The company, called Make Sunsets, conducted the field tests without prior notice or consent from the Mexican government.
This is one of the scary consequences of democratizing technology: volatility. It is getting easier for small teams to take big actions without oversight.
And this is a well-intended initiative. The opposite of this would be ecological or environmental terrorism against businesses or governments perceived to be direct contributors to climate change, which surely will happen as climate change advances and people get desperate.
At least this test was small:
Iseman says he launched two balloons in Baja California last year, each carrying less than 10 grams of sulfur dioxide. That’s a tiny amount of the compound that’s typically released into the air by fossil fuel power plants and volcanoes in much larger quantities — so the release isn’t likely to have had much impact.
The business model is interesting:
Founded in October 2022, Make Sunsets started with the grandiose vision of releasing enough sulfur dioxide to offset global warming from all the world’s CO2 emissions annually. It’s already selling “cooling credits” for the service at $10 per gram of sulfur dioxide — even though it has yet to achieve any measurable impact and can’t guarantee that releasing sulfur dioxide at a bigger scale wouldn’t trigger any unintended problems.

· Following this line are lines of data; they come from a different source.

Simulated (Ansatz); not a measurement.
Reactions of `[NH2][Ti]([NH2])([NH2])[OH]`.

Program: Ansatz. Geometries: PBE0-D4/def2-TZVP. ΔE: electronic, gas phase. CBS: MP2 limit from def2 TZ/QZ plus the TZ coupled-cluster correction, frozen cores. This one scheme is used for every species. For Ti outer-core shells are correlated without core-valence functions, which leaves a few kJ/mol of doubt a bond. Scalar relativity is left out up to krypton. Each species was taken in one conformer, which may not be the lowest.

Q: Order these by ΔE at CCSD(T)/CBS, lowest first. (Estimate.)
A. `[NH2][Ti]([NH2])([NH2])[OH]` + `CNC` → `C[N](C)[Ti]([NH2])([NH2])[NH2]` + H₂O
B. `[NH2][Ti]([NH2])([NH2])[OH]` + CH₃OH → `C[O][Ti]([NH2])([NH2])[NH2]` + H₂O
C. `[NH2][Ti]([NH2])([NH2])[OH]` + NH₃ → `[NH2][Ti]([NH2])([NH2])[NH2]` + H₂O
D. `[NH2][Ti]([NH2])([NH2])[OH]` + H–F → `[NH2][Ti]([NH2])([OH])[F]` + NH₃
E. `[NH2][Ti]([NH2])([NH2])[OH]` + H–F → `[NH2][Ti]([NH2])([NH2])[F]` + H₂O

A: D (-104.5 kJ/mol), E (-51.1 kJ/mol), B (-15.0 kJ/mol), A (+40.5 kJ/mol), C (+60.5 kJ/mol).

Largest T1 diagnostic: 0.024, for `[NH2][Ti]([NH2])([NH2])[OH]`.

This has obvious parallels with Climeworks, who was recently paid by a few big tech companies to pull carbon from the atmosphere. It is hard to imagine this business model working at scale, though… surely there is a kind of prisoner’s dilemma at play that will keep every company from chipping in. Perhaps we need regulators to require businesses to purchase credits like these to properly recognize the environmental costs of business.